Dir.: Michèle Stephenson; Documentary with Rosa Iris Diendomi Alvarez, Gladys Feliz-Pimental, Teofilo Murat; USA/Canada/Dominican Republic 2020, 97 min.
Stateless, a documentary debut for Canadian writer/producer Michèle Stephenson, follows the turbulent lives of two feisty women at the opposite end of the political spectrum in the Dominican Republic (DR), a country undergoing a long history of conflict, not least the massacre of 30 000 citizens under the dictatorship of Rafael Trujillo in 1937.
In Trujillo’s drive to “whiten” the population of the DR he ordered the slaughter not only of Haitians, but also the darker skinned DR population. To cap it all, in 2013, a decree by the nation’s Supreme Court stripped about a few hundred citizens of their rights (dating back to 1929) despite their heritage, making them effectively stateless in their own country.

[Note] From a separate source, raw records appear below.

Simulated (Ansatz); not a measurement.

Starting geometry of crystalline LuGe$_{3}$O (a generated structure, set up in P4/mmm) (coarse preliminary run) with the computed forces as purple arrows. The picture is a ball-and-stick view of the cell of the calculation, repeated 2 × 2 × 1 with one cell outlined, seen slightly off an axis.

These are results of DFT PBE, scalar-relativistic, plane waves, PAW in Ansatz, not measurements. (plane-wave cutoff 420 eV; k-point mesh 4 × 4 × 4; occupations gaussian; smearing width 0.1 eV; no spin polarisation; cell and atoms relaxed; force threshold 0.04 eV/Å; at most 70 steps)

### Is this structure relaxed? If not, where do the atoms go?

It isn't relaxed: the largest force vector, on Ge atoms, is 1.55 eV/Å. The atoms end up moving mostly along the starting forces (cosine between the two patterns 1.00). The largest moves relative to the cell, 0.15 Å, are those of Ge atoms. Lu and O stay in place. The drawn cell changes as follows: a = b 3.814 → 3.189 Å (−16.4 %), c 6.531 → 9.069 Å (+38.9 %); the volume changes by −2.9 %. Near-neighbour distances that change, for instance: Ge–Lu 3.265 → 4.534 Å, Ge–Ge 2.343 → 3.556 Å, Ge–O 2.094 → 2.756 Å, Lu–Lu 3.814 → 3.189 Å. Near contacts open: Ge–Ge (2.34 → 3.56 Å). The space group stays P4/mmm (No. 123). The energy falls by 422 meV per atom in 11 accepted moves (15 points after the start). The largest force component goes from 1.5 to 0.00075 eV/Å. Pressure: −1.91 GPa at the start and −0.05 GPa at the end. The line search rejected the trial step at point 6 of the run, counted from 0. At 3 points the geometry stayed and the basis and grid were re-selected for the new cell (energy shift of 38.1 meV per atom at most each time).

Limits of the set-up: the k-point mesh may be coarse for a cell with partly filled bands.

Human rights lawyer Rosa Iris Diendomi Alvarez sums up the status quo: “They are here, but they don’t exist”. We watch her touring the country, and helping the disenfranchised to claim their rights, keeping up with the often conflicting stance of the authorities, who try to keep as many people as possible disenfranchised. Alvarez is also actively campaigning against electoral corruption and is an advocate of social justice. Later, she will run for congress, but the game is rigged, her opponent is able to triumph with the help of many 100 pesos notes.
Meanwhile, her cousin Juan Teofilo Murat, who has spent all his life in the DR, now lives in Belladere, Haiti, close to the border. He is one of the many “dispossessed”, even though his documents, according to Alvarez, are proof of his DR citizenship. Their trip together into the DR, the pair are wearing hidden body cameras, is an ordeal. They are countless times stopped for no reason, always being asked “Are you Dominican?” On TV, we listen to DR president Danilo Medina, responding to claims that his government is currently expelling Haitian Dominicans, although he claims the opposite, introducing an identification document under a “national regularisation plan”.
His ‘benevolence’ is in stark contrast to the behaviour of his political allies, such as Gladys Feliz-Pimentel, a member of the Dominican Nationalist Party, who is a direct descendant of one of the nation’s founding fathers. She was once married to a black Dominican man, whom she divorced. Both her children are black. We meet her at a bridge crossing between the to countries, where she pontificates that “the Haitians coming into the country only want to murder DR citizens, chopping them up”. She recalls, the Israeli government telling the then President Hipolito Mejia to ‘build a wall’. But he, unfortunately, did not listen. Pimentel and her party are making up for it, we see many posters advocating the building of a wall, which, so Pimentel “is the basis for nation building”. Later we see her on the podium during a party congress, quoting Philippine president Duarte as a positive example of how things should be done, before starting to sing the country’s National Anthem.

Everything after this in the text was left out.